Adrian Smith

Adrian Smith


The Trade Priorities and Accountability Act Opens Opportunities for Nebraska Agriculture Producers


We have arrived at a crucial moment of opportunity for our country as we negotiate two important trade agreements: the Trans-Pacific Partnership (TPP) with 11 countries bordering the Pacific Ocean, and the Transatlantic Trade and Investment Partnership (TTIP) with the European Union. Considering trade supports one in five jobs in our state, opening more markets to Nebraska products is essential to growing our rural economy.

Trade agreements break down other countries’ barriers to our exports and require them to abide by the same rules we do, which is vital to leveling the playing field for Nebraska’s producers, manufacturers and consumers. These agreements also help maintain U.S. leadership in our global economy, rather than allowing countries like China to make the rules. If we do not step up and lead in the trade arena, American agriculture producers will be left behind.

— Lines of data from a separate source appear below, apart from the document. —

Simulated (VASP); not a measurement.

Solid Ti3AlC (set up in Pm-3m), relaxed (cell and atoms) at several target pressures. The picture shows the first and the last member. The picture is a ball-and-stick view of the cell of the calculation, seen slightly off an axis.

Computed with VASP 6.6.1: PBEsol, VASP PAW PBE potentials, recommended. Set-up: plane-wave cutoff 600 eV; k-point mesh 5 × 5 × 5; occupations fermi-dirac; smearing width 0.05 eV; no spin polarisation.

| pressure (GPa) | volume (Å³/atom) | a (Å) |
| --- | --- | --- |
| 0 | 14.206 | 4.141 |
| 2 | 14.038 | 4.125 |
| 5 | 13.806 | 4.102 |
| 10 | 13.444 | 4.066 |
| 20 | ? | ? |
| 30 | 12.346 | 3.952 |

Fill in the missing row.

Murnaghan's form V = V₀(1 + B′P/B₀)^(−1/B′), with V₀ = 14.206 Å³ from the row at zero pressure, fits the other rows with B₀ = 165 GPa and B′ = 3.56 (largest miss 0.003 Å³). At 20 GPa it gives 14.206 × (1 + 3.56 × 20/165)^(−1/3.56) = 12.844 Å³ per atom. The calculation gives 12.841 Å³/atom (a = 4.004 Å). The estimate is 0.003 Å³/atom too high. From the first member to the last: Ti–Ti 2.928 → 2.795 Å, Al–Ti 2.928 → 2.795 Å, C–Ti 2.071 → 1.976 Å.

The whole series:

Our negotiating partners make their best offers to lower trade barriers and set high standards if they know Congress will not re-write an agreement later. For America to get the best possible deal in trade negotiations, passing the Trade Priorities and Accountability Act, also known as TPA, is the necessary first step.   

The House Ways and Means Committee, on which I serve, has jurisdiction over trade policy. Chairman Paul Ryan recently introduced the Trade Priorities and Accountability Act (TPA), which we passed out of committee on Thursday.  The president already has the constitutional authority to negotiate trade agreements with other nations, but TPA empowers Congress to direct the administration’s trade negotiations from the outset. This legislation will soon proceed to the House floor for a vote.  

With TPA, the administration must consult with Congress throughout the negotiating process to allow for needed oversight. Chairman Ryan’s bill specifically requires the Office of the United States Trade Representative (USTR) to promptly provide the classified texts of all trade negotiations to any Members of Congress who request them. The text of a completed trade agreement also must be made public for at least 60 days before the president signs it to allow the American people to review it as well.  

No trade agreement can go into effect without congressional approval. However, if the administration adheres to the negotiating objectives and meets stated obligations, TPA guarantees trade agreements are allowed an up-or-down vote in Congress. If not, Congress can certify TPA objectives were not adhered to and turn off TPA to stop the agreement.

During our Ways and Means Committee meeting on Thursday, I stressed to Chairman Ryan the importance of ensuring this TPA legislation addresses the European Union’s unscientific restrictions on U.S. meat, poultry, and biotechnology crops. He agreed this must be a priority and confirmed the negotiation objectives Congress provides to the administration under TPA would include reducing or eliminating these non-tariff barriers to U.S. agriculture products.    

Nebraska’s Third District is the number one agriculture district in the nation. To remain the country’s agriculture leader and continue to grow our rural economy, we need to open more markets to Nebraska exports. With more than 95 percent of the world’s customers living outside our country, TPA is the first step to breaking down barriers for America’s hardworking producers.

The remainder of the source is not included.